"Fight Fever, Fight Fever, we know how to do it," as the Bee Gees never sang, or maybe they did - I've always had problems understanding the high-pitched warblings of the brothers Gibb. My ears are tuned to deeper sounds, like the great lolloping land-whale that I am. Anyway, that incredibly poor introduction sets me up to reveal today's game: it's Viccom's 1994 Neo Geo slugfest Fight Fever!
Fight Fever is a one-on-one fighting game from smack-bang in the middle of the post-Street Fighter II boom, which means I'm in for an easy ride today because everyone has played Street Fighter II and Fight Fever - as with so many fighting games of the time - sticks so firmly to the template laid out by Capcom's pugilistic masterpiece that I barely need describe it at all.
Of course, not everything is directly lifted from Street Fighter II, and the intro shows an old man sitting on a mountaintop while the phrase "You want? Taekwondo champ of the world?" scrolls vertically alongside him. Yes, Fight Fever can't even muster the ambition to try to find the world's greatest fighter or gain the ultimate power that lies within a man's fist, it's just a glorified taekwondo tournament. Taekwondo is something of a theme in this game, but I'll talk about that later. First, I think we should meet the eight playable characters, because what else determines how good a fighting game is but the warriors at your disposal? Apart from the gameplay, I mean.
Before I reveal them to you, have a think about the kinds of standard fighting game archetypes and try and guess which ones will be appearing in Fight Fever. It'll be fun (no it won't)!
Fighting Game Archetype: White-Gi-Wearing Karate Man.
Okay, so he uses taekwondo and not karate but he's the same old Ryu-a-like that appears in almost every fighting game, and his complete lack of personality and shoes of course means that he's the main character. Can he shoot balls of fiery life energy from his hands?
You bet your ass he can, and yet this remarkable power is not nearly enough to make him interesting and poor old Han takes the wooden spoon as Fight Fever's dullest character. The curse of the Main Character strikes again.
Fighting Game Archetype: Gymnastic Asian Woman.
Chun-Li dressed up in Vega's calf-length, two-tone trousers, Miyuki uses speed to help her to victory, or at least she would if Fight Fever wasn't such a slow game overall. She's still one of the more effective characters, thanks in part to her special move where she jumps onto her opponent's face and claws away at their eyes with a degree of grace and elegance usually reserved for Saturday-night scraps between two warring hen parties.
Fighting Game Archetype: none?
That's right, I don't think there are enough bartending German taekwondo masters out there for it to be, you know, a thing. Rophen Heimer is at least unique, then, but sadly he's just another taekwondo master and even his admittedly sweet Village People moustache can't change that. He's got a fireball and a flying kick, but then so does everyone else in this game. Each star on his outfit represents at time he beat someone up for getting karate and taekwondo mixed up, the studded leather wristbands are just a personal preference.
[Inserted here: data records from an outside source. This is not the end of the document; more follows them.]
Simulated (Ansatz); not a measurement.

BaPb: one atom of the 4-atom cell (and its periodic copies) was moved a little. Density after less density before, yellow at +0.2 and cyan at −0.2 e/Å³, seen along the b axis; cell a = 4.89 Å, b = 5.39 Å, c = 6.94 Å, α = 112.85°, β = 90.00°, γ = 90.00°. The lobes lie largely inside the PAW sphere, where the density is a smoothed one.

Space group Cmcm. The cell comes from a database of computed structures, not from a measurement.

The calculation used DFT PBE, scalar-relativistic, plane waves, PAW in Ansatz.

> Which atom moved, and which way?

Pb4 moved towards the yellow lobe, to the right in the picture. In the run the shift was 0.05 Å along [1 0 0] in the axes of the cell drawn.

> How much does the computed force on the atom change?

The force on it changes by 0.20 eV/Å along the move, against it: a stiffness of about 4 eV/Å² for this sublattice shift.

Fighting Game Archetype: American Athlete.
I could be wrong, but I think there's a pretty decent chance that Magic Dunker is American. He's definitely a basketball player, as indicated by his pre-fight animation where he dribbles a basketball, his special move that sees him throw a flaming basketball at his opponent and his other special move that turns him into a roaring tornado of pain.
Yeah, that one. You see that kind of thing all the time in the NBA, right?
Magic's probably my favourite character in the game - while he may look like the whole USA Team from King of Fighters '94 compressed into a single character, he stands out in Fight Fever's mediocre roster as being that little bit more interesting than the others.
Fighting Game Archetype: "Primitive" Brazilian.
His name's Golrio and he dances on the sand. Well, in the rainforest, because he's another Brazilian who lives outside the confines of "modern society," only leaving his jungle home on the promise of a good old-fashioned punch-up. Yeah, he's like Blanka. How much like Blanka? I made this comparison image to help you decide.
That's Golrio on the right, just to confirm. Like Blanka, most of his moves revolve around throwing himself at his opponent, but unlike Blanka's compact and forceful "roll into a ball" techniques, Golrio slides around on his belly like the whole world is his personal slip 'n' slide. Good work, Golrio, you've managed to be less dignified that the feral beast-man wearing cut-off denim shorts.
Also, the announcer clearly says "Glorio" when you select him. Which is his real name? Who knows, and indeed, who cares?
Fighting Game Archetype: Headswap of the Main Karate Man.
Kim Hoon is the Ken to Han Baedal's Ryu - they share most of a move set and a recoloured sprite, but Kim ended up being by far the more interesting of the two. He's sporting quite the mullet, which I'm sure was already more than enough to pique your interest, but there's also the fact that he's apparently Mexican despite being called Kim Hoon, his chosen fighting arena is in front of an Aztec temple bedecked by Vegas-style dancing girls and he has a unique special move where he spins through the air while stretched out, a move I can only assume was inspired by seeing some crash dummy footage taken from the testing of an especially unsafe car.
Well done, Viccom, you've fallen into the trap of making the rival more interesting than the main character. I couldn't give a stuff about Han Baedal, but I definitely want to learn more about Kim, like the number of his barber.
Fighting Game Archetype: Shaolin Warrior.
He's a master of Shaolin kung-fu, what else is there to say? Well, he can set his ponytail on fire at a moment's notice and hit people with it, which doesn't seem like a terribly Buddhist thing to do but what would I know? I'm about as spiritual as a tin of baked beans. Maybe setting your barnet on fire is the path to true enlightenment.
Anyway, Chintao. He likes kicking things and his stage is a parade ground where monks on horseback trot by to watch Chintao get his ass kicked by every passing basketball player / German bartender / masked soldier that he faces off against.
Fighting Game Archetype: Military Muscle Man.
This is Nick Commando, the masked soldier mentioned above. He's probably supposed to be called "Nick the Commando," unless Commando is his actual surname and his joining the armed forces was predestined through nominative determinism. Like all soldiers, Nick fights not with guns but with grenades and by headbutting people, which is probably why he wears his trademark mask. No, forget that, the mask is actually the Terror Mask from Splatterhouse and Nick is the latest recipient of its dark powers. C'mon, give me this one, I've got to spice up this cavalcade of chumps somehow.
A motley crew indeed, and one of the most uninspiring groups of professional face-punchers ever assembled, leaving Fight Fever with only its gameplay to fall back on. That is a shame, because Fight Fever isn't all that much fun to play.
Being a Neo Geo game, Fight Fever uses the standard SNK four-button control system, with heavy and light punches and kick. That's really all there is to the combat - no King of Fighters-style rolling or dodging here, just the basic punches and kicks plus whatever special moves your chosen character can perform.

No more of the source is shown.